The political and social spectrum of Italy, in the aftermath of world war II was imbued, then, by a strong sense of social responsibility and the willingness to achieve a redistribution of wealth. This would be driven by a political engine that would guarantee a higher level of political participation in the life of the new republic. This acknowledgement of the social relevance of economic action and its underlying motivations, the reasons for action, and the ethical implications and consequences of economic action has never disappeared from economics in Italian academia.

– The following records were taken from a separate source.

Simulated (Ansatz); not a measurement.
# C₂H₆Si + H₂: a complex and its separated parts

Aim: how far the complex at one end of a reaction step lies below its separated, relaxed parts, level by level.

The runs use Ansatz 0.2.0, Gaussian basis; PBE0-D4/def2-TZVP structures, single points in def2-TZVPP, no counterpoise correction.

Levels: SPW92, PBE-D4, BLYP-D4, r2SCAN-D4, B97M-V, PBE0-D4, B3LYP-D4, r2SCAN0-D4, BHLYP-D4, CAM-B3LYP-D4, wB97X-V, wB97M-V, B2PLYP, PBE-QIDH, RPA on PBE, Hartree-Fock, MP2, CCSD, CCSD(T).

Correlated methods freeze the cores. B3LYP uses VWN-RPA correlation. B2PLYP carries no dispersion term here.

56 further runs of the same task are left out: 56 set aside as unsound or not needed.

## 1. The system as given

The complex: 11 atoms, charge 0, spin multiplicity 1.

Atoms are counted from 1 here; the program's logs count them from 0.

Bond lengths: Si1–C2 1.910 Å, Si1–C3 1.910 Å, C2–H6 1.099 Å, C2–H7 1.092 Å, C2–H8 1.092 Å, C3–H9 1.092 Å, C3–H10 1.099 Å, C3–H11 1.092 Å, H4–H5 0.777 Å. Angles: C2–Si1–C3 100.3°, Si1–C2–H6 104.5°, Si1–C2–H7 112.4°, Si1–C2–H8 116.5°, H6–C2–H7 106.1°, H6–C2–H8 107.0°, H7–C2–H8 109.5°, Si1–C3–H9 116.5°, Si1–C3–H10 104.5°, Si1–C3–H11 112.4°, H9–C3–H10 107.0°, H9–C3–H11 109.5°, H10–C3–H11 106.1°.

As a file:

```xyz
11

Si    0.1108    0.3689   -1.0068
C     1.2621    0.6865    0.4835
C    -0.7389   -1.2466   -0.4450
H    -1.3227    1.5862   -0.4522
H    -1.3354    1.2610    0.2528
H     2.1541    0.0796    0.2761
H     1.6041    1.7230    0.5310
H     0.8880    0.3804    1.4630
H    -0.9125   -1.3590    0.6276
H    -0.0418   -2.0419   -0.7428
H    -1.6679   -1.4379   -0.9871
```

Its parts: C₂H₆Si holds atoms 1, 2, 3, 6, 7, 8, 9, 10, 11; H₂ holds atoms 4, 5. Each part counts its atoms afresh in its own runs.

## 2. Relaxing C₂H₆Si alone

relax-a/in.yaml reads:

A contemporary approach to understanding the role of “community” within the economic framework has been offered by the “Scuola di Economia Civile” (School of Civic Economy, SEC). The school is an initiative born in 2012 from a collaboration of scholars and professors with the funding of private and religious institutions, such as “BancaEtica” and the “Associazione Cristiana Lavoratori Italiani.” The school aims to influence public and private entrepreneurship toward an understanding of economics based on people, relations, and places. According to the foundational values of the school, an economy should go beyond conflict and competition and, instead, focus on generative markets that are based on relationality and the gratuity of action between people (Scuola di Economia Civile 2019). The school aims to inspire a cultural and ethical transformation in our understanding of economics, based on virtue, citizenship, and common good. The theoretical framework of the school is rooted in catholic theology and the work of Antonio Genovesi, a writer and economist who lived in Naples in the eighteenth century.

The theoretical framework of the SEC can be traced most effectively by reading and examining the academic work of the scholars and economists involved in the project, one of the most important authors being Luigino Bruni. As Bruni and Zamagni have affirmed, in their Dizionario di Economia Civile, social scientists must take into account the value of intersubjectivity in economic analysis (Bruni and Zamagni 2009, 6). Bruni and Zamagni also make a distinction between “social relation” and “personal relation,” describing the second as more important and fundamental for the wellbeing of society. “Social relations” are, in fact, totally anonymous and can be abstracted by specific subjects, they can be “typified” and described in anonymous and impersonal forms. The second, instead, depends on and relies on the individual subjectivity of the people involved (Bruni and Zamagni 2009, 6–7). In this interpretation, economic relations are described as another form of relation between persons, between subjects. The market is not just the place where “contracts” and “interests” meet, but is also a place where friendships, relationships, and reciprocity are found. The market is another form of the common life, and shares the same fundamental principle—reciprocal assistance. Therefore, an analysis should at least be aware of, if not able to analyze, the “unspoken” in said relations: emotions, beliefs, values, etc. In fact, according to the authors, to reduce the complexity of motivations, drives, and interiority to the merely observable effects of the economic relation is a methodological fallacy (Bruni and Zamagni 2009, 8–9). For this reason, the “contract” and the “interest” cannot be the only theoretical foundation for understanding the market. Based on (not always) reciprocal advantage, it also needs love, agape, and to be a place of reciprocity and assistance. In the interpretation of the SEC, the human person is influenced by many factors that can be understood only when these motivations bring the actor into a relationship with another. According to the author, an economic framework based on this kind of anthropology would also be able to analyze and evaluate other ways of relating that do not immediately sit perfectly within economic action (such as gratuitous action or gift-giving; Bruni and Zamagni 2009, 9).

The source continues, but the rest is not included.